With the introduction of database appliances, Oracle is not only giving database administrators (DBA) more control over the virtual and physical IT environment, the number of databases that a single DBA can manage is increasing dramatically.
Oracle today launched Oracle Database Appliance X3-2, which increases overall database performance by a factor of two by adding the latest Intel Xeon processors, over twice as much on-board memory, three times as much Flash memory and four times as much storage capacity.
According to Sohan DeMel, Oracle vice president, product strategy and business development, Oracle has yet to commission a study concerning the number of databases that a single DBA can now manage. But the company is seeing customers manage as many as 36 database appliances using a single DBA.
DeMel says that combination of advance deployment templates that give DBAs more control over the IT environment means that DBAs have never been more empowered because the templates automate much of the management of parallelism across the IT environment. In addition, the patch management process across both hardware and software is automated, says DeMel.
With this new version of the Oracle database appliance, Oracle is also adding support for OracleVM, which gives DBAs a virtual machine platform that allows them to pin a specific database to a specific set of infrastructure resources.

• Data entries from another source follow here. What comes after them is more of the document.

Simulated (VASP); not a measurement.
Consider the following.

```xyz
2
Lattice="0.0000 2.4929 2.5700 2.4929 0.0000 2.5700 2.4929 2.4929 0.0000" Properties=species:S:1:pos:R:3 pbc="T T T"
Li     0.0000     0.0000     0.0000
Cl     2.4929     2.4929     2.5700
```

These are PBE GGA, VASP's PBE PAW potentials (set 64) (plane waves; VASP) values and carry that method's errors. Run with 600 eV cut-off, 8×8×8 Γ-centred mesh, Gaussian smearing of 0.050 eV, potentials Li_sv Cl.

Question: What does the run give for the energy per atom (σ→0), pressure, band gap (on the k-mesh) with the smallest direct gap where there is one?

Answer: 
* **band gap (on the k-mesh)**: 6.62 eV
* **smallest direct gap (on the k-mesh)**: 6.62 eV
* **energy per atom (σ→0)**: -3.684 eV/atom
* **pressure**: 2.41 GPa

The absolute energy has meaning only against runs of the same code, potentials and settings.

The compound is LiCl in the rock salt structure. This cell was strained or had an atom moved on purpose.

In some respects, DeMel says appliances represent the second coming of highly integrated midrange systems such as the IBM AS/400. Midmarket IT organizations have huge demand for compute capacity; they just lack the ability to hire specialists to run storage and networking alongside a database.
The degree to which the appliance phenomenon will take hold in the midmarket remains to be seen. But what is for certain is that across the IT spectrum generalists are being asked to do more not necessarily with less, but rather with more integrated IT platforms.